Just like real football, Fantasy Football (FF) has a lot to teach us about real life. In How to Coach an Undefeated Football Team, I looked at the real life qualities that make a team successful, whether on a football field, or a Hollywood lot, or in a corporate board room. 


Successful teams are not built by assembling a locker room full of great athletes. Great athletes tend to be ego-centric; often they are all about their own stats. Winning games is a secondary byproduct of playing well.

Even if that’s not the case, great athletes can have an inflated sense of their own importance. I was part of a ‘team’ once where each of the 4 members thought that he was the most important player on that team and, from each’s perspective, he was not wrong. Needless to say, things did not go well for that ‘team’! 


You cannot build an undefeated football team by combining parts to form a whole; you must start with your concept of the whole and then curate ‘parts’ conducive to the holistic success of your team.


Of course, IRL things are rarely this simple. IKEA like, you often find yourself stuck with a pile of ‘must use’ parts before you even begin to build out your whole…and we all know what happens if you end up with unused pieces.     


To build a winning team IRL, you must work from the whole to its parts. First ask yourself, what would a winning team look like? Then, what are the components needed to foster such a whole? Now go build your roster.

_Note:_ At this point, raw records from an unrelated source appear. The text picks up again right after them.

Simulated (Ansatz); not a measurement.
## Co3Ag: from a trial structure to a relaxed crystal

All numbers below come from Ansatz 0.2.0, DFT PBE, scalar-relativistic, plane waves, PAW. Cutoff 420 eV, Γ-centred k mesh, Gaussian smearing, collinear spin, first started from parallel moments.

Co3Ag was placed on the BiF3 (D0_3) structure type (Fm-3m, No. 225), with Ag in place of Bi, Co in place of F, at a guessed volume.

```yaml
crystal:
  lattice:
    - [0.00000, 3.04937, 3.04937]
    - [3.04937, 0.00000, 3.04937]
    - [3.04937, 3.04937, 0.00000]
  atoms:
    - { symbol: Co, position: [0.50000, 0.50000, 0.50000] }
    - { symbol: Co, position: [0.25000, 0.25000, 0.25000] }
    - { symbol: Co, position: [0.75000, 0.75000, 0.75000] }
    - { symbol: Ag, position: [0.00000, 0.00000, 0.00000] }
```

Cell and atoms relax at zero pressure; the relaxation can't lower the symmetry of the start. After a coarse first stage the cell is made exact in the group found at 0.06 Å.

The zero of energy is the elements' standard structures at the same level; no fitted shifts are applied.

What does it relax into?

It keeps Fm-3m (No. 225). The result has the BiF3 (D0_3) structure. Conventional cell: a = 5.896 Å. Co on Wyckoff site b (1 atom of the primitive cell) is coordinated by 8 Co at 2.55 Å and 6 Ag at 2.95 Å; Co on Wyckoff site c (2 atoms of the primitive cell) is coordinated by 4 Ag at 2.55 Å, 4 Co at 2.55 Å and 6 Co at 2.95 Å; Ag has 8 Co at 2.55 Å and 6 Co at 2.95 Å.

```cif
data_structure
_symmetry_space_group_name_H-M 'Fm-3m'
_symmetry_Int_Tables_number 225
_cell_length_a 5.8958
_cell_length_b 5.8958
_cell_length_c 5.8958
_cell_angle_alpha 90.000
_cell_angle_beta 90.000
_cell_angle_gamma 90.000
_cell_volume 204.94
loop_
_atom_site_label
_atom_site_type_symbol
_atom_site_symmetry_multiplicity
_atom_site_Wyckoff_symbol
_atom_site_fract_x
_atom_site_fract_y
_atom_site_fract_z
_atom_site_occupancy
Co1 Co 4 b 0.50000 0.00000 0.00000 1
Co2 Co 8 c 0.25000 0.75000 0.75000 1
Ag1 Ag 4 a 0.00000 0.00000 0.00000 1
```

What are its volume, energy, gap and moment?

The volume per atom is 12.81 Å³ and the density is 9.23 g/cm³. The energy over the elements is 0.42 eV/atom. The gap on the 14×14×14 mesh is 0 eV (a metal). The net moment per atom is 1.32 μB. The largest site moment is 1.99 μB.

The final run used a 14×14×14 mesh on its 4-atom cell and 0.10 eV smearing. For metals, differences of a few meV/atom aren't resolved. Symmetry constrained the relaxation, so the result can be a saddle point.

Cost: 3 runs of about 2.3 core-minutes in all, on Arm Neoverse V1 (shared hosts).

Truth to tell, IRL there are no ‘parts’, only wholes…and wholes within wholes. Each player is a whole, a unique synthesis of a variety of physical attributes, acquired skills, and mental attitudes. It is how those attributes combine to form the whole, and how that whole contributes to the meta-whole (the team) that gives each player his unique value


Wholes cannot be compared based solely on their component attributes. Obviously, objective ‘facts’ cannot be ignored but it is how those facts fit together to form a whole (the player) within a whole (the team) that creates value.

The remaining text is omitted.